The Instituto Cervantes, which promotes Spanish language and culture around the world, has announced that Gabriel García Márquez, the author of 'One Hundred Years of Solitude' and 'Chronicle of a Death Foretold', has overtaken Miguel de Cervantes to become the most translated Spanish-language writer of the century so far.

Not that you should crack out the violins or attack any windmills in his honour, mind you – Cervantes remains the most translated writer in Spanish over the past eight decades, with 'Don Quixote' still standing as one of the best-selling novels of all time, alongside 'The Count of Monte Cristo' by Alexandre Dumas and J. R. R. Tolkien’s 'The Lord of the Rings' trilogy of books.

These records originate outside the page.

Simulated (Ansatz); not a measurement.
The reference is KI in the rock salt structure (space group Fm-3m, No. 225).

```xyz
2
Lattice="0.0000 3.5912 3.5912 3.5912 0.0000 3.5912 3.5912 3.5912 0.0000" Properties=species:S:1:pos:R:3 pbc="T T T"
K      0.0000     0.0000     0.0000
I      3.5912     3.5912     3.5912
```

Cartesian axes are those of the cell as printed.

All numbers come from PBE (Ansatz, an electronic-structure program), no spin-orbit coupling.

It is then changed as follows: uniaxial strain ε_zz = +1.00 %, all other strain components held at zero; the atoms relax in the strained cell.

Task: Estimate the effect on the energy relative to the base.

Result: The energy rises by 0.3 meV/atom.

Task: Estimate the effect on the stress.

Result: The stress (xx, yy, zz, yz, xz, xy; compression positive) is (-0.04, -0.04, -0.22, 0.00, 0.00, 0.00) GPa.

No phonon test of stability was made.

The news of García Márquez’s new literary dominance comes as the Instituto Cervantes puts together its new Mapa Mundial de la Traducción (World Translation Map), which will be unveiled at the IX Congreso de la Lengua – the ninth National Spanish Language Congress in Cádiz.

The institute’s new tool, created in collaboration with the Spanish government’s directorate for Books and Reading Development and the National Distance Education University’s Digital Humanities Laboratory, uses metadata to get a clear picture of which Spanish-language writers were being most widely translated into different languages and to trace the history of translations in Spanish between 1950 and 2022. By tracking trends in the translation, the World Translation Map highlights the authors who have made the biggest impact on global readership.

According to the data from 2000 to 2021, Gabriel García Márquez, Isabel Allende ('The House of the Spirits'), and Jorge Luis Borges ('The Aleph') are the top three most translated Spanish authors, with Peruvian Mario Vargas Llosa ('The Time of the Hero') following closely behind.

Carlos Ruiz Zafón ('The Shadow of the Wind'), Arturo Pérez-Reverte ('The Club Dumas'), Luis Sepúlveda ('The Old Man Who Read Love Novels'), Roberto Bolaño ('The Savage Detectives'), and Javier Marías ('A Heart So White') complete the list of ten most translated authors.

©Maxppp - Mario Guzman - Public Domain - Britannica
The top 3 most translated Spanish authors, from left to right: Gabriel García Márquez, Isabel Allende, and Jorge Luis Borges©Maxppp - Mario Guzman - Public Domain - Britannica

Getting into the nitty-gritty, the new data shows that García Márquez dominates in Arabic and Portuguese, Allende, Vargas Llosa, and Ruiz Zafón are the most translated authors from Spanish to Swedish, while García Márquez, Pérez-Reverte, and Borges take the top spots for translations into Russian.

Cervantes is only the most translated Spanish author in Chinese, while Franco-Chilean writer and avant-garde filmmaker Alejandro Jodorowsky ('El Topo') tops the French language list.

While Allende is the most translated Spanish author in Italian, English, and German, women are very under-represented on the map.

Its top 10 female authors are: Allende; María Isabel Sánchez Vegara ('Little People, Big Dreams'); Saint Teresa of Ávila ('The Interior Castle'); Laura Esquivel ('Like Water for Chocolate'); Alma Flor Ada ('Where the Flame Trees Bloom'); Anna Llimós Plomer ('Make it with Plants'); Almudena Grandes ('The Ages of Lulu'); Paloma Navarrete ('Other Frontiers, Other Realities'); Sister Juana Inés de la Cruz ('Pawns of a House'), and Zoé Valdés ('Café Nostalgia').

The World Translation Map will be unveiled on Wednesday at the National Spanish Language Congress. The event starts today and lasts until 30 March.